THE JUDICIAL POWER OF DEVELOPING UNWRITTEN LAW

The English common law was and is an unwritten law. To find it one has to look in legal treatises and reports of judicial decisions. Its historical development has been not unlike that of Rome. In Rome, as in England, there were in early times written enactments or governmental declarations of standing rules on but few points. Some of these writings were of special importance, such as the twelve tables of Rome and the Magna Charta of England. These were regarded as so bound up with the very life of the people as to have a place by themselves, and a superior force to anything to the contrary to which the free consent of the people was not formally given. But in general Romans and Englishmen preferred to make custom their law, and to let this law grow "not with observation," but insensibly from day to day as the needs of their social organization might be found to require. It was a wise preference, and founded on a better philosophy than they knew—than the world knew, until the theory of evolution was demonstrated by Darwin and applied to governmental science by Spencer.

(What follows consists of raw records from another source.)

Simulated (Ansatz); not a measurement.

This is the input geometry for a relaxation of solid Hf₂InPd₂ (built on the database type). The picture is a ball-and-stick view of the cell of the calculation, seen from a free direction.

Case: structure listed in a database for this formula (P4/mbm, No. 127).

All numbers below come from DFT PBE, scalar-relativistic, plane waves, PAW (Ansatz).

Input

A customary law for a people of advancing civilization and power must expand with corresponding rapidity. There will soon be disputes as to what it is on certain points and a demand for some authoritative information as to this. In Rome, the priests gave it at first, and then the lawyers. In England, the priests never gave it, as priests. There was no sacred college of law. Priests took part in legislation. A priest, at the king's right hand, was his spokesman in doing equity. But it was from the first the king as a judge, or the king's judges deputed by him and sitting for him, who settled controverted questions of common law. For the Roman and for the Englishman the first representatives of government who could be called judges were primarily and principally executive officers. The Roman prætor was not given judicial functions because he had legal attainments. The aula regis of early England was composed of the great officers of state. The chief justiciar, however, soon ceased to be prime minister. His associates on the bench, as law became a recognized profession, came to be chosen largely for their fitness for judicial work and to be kept at it during the king's pleasure. At Rome, on the contrary, the prætorship remained a political place, held for a fixed term, and a brief one. Information as to the unwritten law applicable to any controversy between parties had therefore to be sought from others. The lawyers could give it; and it was to them, not to the judges, that resort was had. The opinion of a great jurist was for Rome what the opinion of a judge was for England. It was commonly accepted as conclusive not only by the people but by the courts.

Such opinions profess to state what the law was by which rights accrued out of a past transaction. In fact, they often do much more. By declaring that to be the law, and declaring it with authority, they are the first to make it certain that it is the law. The difference between this and making law is not great.

The Romans at first accorded authority to the opinions (responsa) of lawyers only because of the standing and reputation of those who gave them. Later the emperors gave an official character and weight to the opinions of certain lawyers of the past. The English always accorded authority to the opinions of their judges, because they spoke for the state. Americans from the first have done the same.

American judges have exercised these powers of ascertaining and developing unwritten law even more freely than English judges. They were forced to it as a result of applying the common law of one people to another people inhabiting another part of the world and living under very different social conditions. In doing this it was necessary to reject not a little of what for England had already been definitely settled and universally accepted. The legislatures of the colonies and States rejected much, but the courts rejected more. The legislatures also added much, but the courts added yet more.